A nearness to Tremendousness —
An Agony procures —
Affliction ranges Boundlessness —
Vicinity to Laws

Contentment’s quiet Suburb
Affliction cannot stay
In Acres — Its Location
Is Illocality —

Emily Dickinson

Some people watch the Oscars in search of “Tremendousness.” The staged importance centered on staged importance that stages life in the middle of life has irony. Like the Pritzker Prize in architecture or awards for literature, small groups confer value on the efforts of others.

Honors in sport have stats to justify them. Prizes in sciences honor huge achievements, defining just how huge a small group think they are.

I have lost hundreds of competitions where a small group determines my relative inadequacy. But I am entering three projects in two weeks in another competition, again, with low hope of anything being deemed better than the other entrants.

But I enter. Emily Dickinson published 10 poems, and she, like all who are published, see editors change what you had intended to share.

Because that is sharing.

What you do is not what others may think it is. The watchers of the Oscars take tiny efforts of a small group and turn them into soundbites of laud and derision. The winners have a “Tremendousness” they, somehow, did not have before they were focused upon.

I judged a competition a few decades ago, and an entrant was special to me. I pled my love to the other jurors and they were OK with it. It was the fifth, and last, time that project could be judged – and the first time that architect won anything. He has gone on to win scores more, probably more than I have.

Did that award make him?

No, no award makes anything, despite the laud. No rejection defines anything except a misfit. We are seen, or we are not seen.

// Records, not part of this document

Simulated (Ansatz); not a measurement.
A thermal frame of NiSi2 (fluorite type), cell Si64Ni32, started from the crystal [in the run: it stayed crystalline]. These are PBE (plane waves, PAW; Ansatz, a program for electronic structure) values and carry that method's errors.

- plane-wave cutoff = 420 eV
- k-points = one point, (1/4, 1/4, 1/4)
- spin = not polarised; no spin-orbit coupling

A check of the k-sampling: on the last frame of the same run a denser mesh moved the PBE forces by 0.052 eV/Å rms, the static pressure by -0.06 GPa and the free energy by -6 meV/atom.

But some watch the Oscars in search of “Tremendousness.”

Emily’s room was where she lived. The words from her were to end with her, they were to be burned. But they were not. Now they are ecstatic in revelation of the thoughts of one human. But not of the author. We do not, can not, know the sacred reality of creation.

We can try to build tabernacles of laud, we who do not do these things. But tabernacles are not valued in their creation but by those who had nothing to do with them, but simply experience them. And what they worship.

Like Emily’s words.

Like the few, fully macerated words that Jesus spoke. Said, remembered, recorded, translated, interpreted, retranslated, reinterpreted, and on. Beauty is just there. Some reveal it, others try to simulate it.

But things we create are just what we make. The things we reveal are from a larger place. “Tremendousness” that we cannot know, but can apprehend.

It is in the rituals like the Oscars, Emily’s words, the Bible, that humans try to capture what God has given us. Impossible, sad really, but it is all we have beyond love.